August 16, 2019 / 1:14 PM / 5 months ago

Breakingviews - Cathay shakeup clarifies China’s corporate muscle

(L-R) Cathay Pacific Group Chief Financial Officer Martin Murray, Chief Executive Officer Rupert Hogg, Chairman John Slosar, Chief Customers and Commercial Officer Paul Loo and Chief Operation and Service Delivery Officer Greg Hughes attend a news conference on the carrier's annual results in Hong Kong, China March 14, 2018.

HONG KONG (Reuters Breakingviews) - It looks as if China is now flying Cathay Pacific Airways. Chief Executive Rupert Hogg and one of his top deputies abruptly resigned on Friday after the company spent a week scrambling to quell a mainland backlash related to Hong Kong protests. The shakeup occurs at an especially bad time for the carrier.

Cathay cryptically cited “safety and security” reasons for replacing Hogg and Paul Loo, the chief customer and commercial officer. The $5 billion airline’s latest struggles, however, relate to employees involved with anti-government demonstrations in Hong Kong. Rebukes and demands from China’s civil aviation officials led to two pilots being sacked, deferential statements from Hogg and new protocols for crews flying in and over the country’s airspace.

Yet the pressure persisted. Beijing-backed enterprises initiated boycotts of Cathay, Hong Kong’s flagship carrier for decades. Analysts at state-owned ICBC put a “strong sell” rating on the stock because of what it called “poor crisis management”. State carrier Air China’s, near-30% stake in Cathay is smaller than that owned by conglomerate Swire Pacific, but Beijing’s sway looks bigger. Chinese broadcaster CCTV disseminated news of Hogg’s departure before it landed officially at the Hong Kong bourse.

New boss Augustus Tang, who resigned as a director at Swire in 2017, arrives at a dicey moment. It’s not obvious why he is better suited to contend either with the unrest in Hong Kong, including airport clashes that caused hundreds of flights to be cancelled this week, or with slower economic growth in the mainland. The airline is also nearing the end of a three-year turnaround plan that depends on growing revenue. Cathay’s cargo division has been battered by the U.S.-China trade war and the protests have hit forward bookings.

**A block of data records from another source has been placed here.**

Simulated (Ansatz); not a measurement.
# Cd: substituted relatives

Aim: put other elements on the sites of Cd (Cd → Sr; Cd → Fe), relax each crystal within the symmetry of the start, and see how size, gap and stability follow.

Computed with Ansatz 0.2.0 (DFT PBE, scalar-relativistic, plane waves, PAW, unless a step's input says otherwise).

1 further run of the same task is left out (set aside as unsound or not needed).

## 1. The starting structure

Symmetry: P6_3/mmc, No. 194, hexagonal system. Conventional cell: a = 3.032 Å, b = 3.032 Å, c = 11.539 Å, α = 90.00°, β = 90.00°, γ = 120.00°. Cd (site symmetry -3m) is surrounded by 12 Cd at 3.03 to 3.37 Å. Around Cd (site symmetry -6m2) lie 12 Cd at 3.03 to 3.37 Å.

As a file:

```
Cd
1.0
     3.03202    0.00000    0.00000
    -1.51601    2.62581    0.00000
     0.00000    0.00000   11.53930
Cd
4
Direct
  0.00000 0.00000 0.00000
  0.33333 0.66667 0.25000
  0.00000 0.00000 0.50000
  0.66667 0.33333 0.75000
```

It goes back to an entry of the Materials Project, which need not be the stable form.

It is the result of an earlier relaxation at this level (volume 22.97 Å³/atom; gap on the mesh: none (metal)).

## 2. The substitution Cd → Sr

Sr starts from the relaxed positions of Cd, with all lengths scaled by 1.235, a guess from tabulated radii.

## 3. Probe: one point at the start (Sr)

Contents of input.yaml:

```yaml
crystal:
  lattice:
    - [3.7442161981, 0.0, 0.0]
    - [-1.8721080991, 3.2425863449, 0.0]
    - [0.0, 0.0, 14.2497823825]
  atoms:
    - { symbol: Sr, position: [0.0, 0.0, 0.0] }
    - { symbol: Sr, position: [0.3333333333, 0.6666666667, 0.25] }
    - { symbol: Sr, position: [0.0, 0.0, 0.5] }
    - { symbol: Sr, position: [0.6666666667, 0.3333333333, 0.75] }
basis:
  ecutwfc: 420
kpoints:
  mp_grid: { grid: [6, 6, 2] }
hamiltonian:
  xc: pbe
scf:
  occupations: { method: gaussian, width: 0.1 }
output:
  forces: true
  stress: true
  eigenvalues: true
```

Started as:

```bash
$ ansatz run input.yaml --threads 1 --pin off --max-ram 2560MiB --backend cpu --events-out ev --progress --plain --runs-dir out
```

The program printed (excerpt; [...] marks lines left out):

The apparent exertion of boardroom influence means that the idea of Air China taking over Cathay is also no longer unthinkable. And other big companies in the former British colony, including HSBC and Jardine Matheson, will be on high alert about their dealings with Beijing. If there were any lingering doubt before about the influence of government officials, there can be none left now.